Improv-laden and groovin.' Gritty, yet polished. Swingin' and funky. Edgy, yet playful. With a name like Kneebody and an album called You Can Have Your Moment, the obvious thing about these mercenaries of sound is that they don't take themselves too seriously. That's because they don't have to when the debris under their fingernails radiates more talent than anything new-and-cool on FM. Adam Benjamin's artistry on the famed Fender Rhodes keyboard never wears thin — no other 'boards on this outing, either. In lieu of guitar, Shane Endsley's trumpet is the perfect foil for Ben Wendell's sax. Bassist Kaveh Rastegar and drummer Nate Wood are the tough-as-bricks rhythm section.
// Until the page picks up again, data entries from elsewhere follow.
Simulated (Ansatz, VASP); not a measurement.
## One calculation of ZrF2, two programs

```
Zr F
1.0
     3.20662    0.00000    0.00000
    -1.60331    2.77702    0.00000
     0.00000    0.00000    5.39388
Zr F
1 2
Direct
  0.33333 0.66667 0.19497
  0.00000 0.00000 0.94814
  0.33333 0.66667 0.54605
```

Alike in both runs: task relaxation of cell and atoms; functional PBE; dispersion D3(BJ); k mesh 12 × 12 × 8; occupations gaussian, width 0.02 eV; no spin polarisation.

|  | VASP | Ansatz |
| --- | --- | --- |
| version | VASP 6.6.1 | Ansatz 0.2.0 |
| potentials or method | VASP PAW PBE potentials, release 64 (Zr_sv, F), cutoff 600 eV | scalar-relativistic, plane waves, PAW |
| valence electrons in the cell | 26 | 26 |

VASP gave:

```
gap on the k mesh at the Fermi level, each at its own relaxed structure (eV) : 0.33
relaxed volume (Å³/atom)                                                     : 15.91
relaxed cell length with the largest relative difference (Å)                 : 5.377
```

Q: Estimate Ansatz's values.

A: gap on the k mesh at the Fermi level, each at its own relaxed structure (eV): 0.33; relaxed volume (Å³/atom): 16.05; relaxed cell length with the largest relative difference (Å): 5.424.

Images of urban sprawl and vehicular blurring spring into action on "Teddy Ruxpin." Once Wendell and Endsley have set things up with their alternating melodic air punches, the band dials up the intensity for an affair that never gets too sticky or complex for complexity's sake. The second track "Held" is a metered drip of carefully staged dissonance, poised to offset a nightmarish groove both funky and hazy. Adam Benjamin's Rhodes conjurations finalize a juxtaposed sense of calm-before-the-storm dread and ignorance-is-bliss mellow. Before the piece plays out, memories of The Onion Field come hither. (Maybe the title should be "Held Up"?)

"The Entrepreneur" is one of several noirish pieces. More Night Gallery than Twilight Zone, the snare brush cadence, suspended Rhodes timbres and low trumpet drones that precede the entrance of the sax are more than sufficiently filmic. Benjamin's Rhodes figures in a more dynamic fashion on "No Thank You Mr. West" and "You Have One Unheard Message."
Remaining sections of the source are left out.